Neck-Loading Asana
/Dear Yogis.
I’m returning to the subject covered last week, the thoughts of David Williams who gave a talk promoting his memoir My Search For Yoga. This week I want to offer you his thoughts on Shoulder Stand and Headstand. He referred to an old article in Yoga International: Headstand and Shoulder Stand: King and Queen No More. David said he had concluded a while ago that they were not noble postures and that they cause damage.
David says The Yoga Institute of India, over 100 years old, was telling yogis in the 1920s not to do headstand’. For David, at this stage in his life, his upside down time is when he does Savasana… he’ll put his legs up a wall. This is his time for having his feet above heart. This is how he has evolved the practice to serve him best. He said yoga has always been there to support his life; to make it better.

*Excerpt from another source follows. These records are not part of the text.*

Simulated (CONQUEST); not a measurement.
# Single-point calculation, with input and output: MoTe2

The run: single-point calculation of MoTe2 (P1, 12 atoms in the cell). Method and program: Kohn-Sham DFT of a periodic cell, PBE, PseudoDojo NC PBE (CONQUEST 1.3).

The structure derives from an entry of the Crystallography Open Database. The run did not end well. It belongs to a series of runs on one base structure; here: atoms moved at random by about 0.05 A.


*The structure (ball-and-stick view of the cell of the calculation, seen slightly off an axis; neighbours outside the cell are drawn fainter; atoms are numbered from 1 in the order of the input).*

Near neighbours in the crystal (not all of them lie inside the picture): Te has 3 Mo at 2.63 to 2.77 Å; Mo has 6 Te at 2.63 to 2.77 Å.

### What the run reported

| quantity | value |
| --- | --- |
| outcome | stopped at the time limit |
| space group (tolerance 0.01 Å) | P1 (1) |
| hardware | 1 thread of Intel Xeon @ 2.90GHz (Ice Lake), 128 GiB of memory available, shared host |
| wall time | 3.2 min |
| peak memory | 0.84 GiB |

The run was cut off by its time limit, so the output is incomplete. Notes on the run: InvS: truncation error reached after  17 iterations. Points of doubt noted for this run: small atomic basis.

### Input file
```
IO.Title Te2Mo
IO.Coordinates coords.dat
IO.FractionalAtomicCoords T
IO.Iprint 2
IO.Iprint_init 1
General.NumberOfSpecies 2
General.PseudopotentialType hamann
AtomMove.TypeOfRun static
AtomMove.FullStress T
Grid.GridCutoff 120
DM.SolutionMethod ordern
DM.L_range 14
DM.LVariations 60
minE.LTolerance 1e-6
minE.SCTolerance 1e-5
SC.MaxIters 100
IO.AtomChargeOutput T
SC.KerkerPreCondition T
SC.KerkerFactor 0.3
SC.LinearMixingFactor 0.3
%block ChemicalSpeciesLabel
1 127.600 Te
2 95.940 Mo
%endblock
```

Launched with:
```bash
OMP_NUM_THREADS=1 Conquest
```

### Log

Here’s the problem, though; people feel nice and a sense of achievement with these royal postures. And because of that sense of triumph, it’s likely that many people ignore the contraindications for this posture, and the particular needs of their body and the distinctive shape of their spine, and go upside-down anyway!
I hear that many gyms and studios in the US don’t teach Headstand and Shoulder Stand for fear of being sued. In this mobile phone age there is widespread forward head carriage and constant neck loading and the cervical spine isn’t what it was. Anyway, make your own decision but the main thing is to live in your body, love life, enjoy yoga practice and develop confidence, not fear, of being in your body.
Zoom Classes
I’ve been adding something to class that I saw on daytime TV. It’s the Hand Walkouts, starting on all fours. The feedback has been… mostly grimaces but I think they were joyful grimaces! Come and have a go today at 4.30.
Yoga in the news
Arab News has: What We Are Reading Today: Psychology of Yoga and Meditation. ... Here for the first time are Jung's illuminating lectures on the psychology of yoga and meditation, delivered between 1938 and 1940. Jung discusses the psychological technique of active imagination, seeking to find parallels with the meditative practices of different yogic and Buddhist traditions.
The Houston Chronicle has: House votes to lift old yoga ban, but don't say Namaste Yoga done in school would be limited to poses and stretches. The bill says the use of chanting, mantras and teaching the greeting “Namaste” would be forbidden.
Times of India has: What is a yoga butt and how can you fix it? Yoga butt is also known as "dead butt syndrome". The phenomenon is referred to as high hamstrings tendinopathy, where the proximal portion of hamstring muscles gets irritated causing pain in the 'sit bones' region.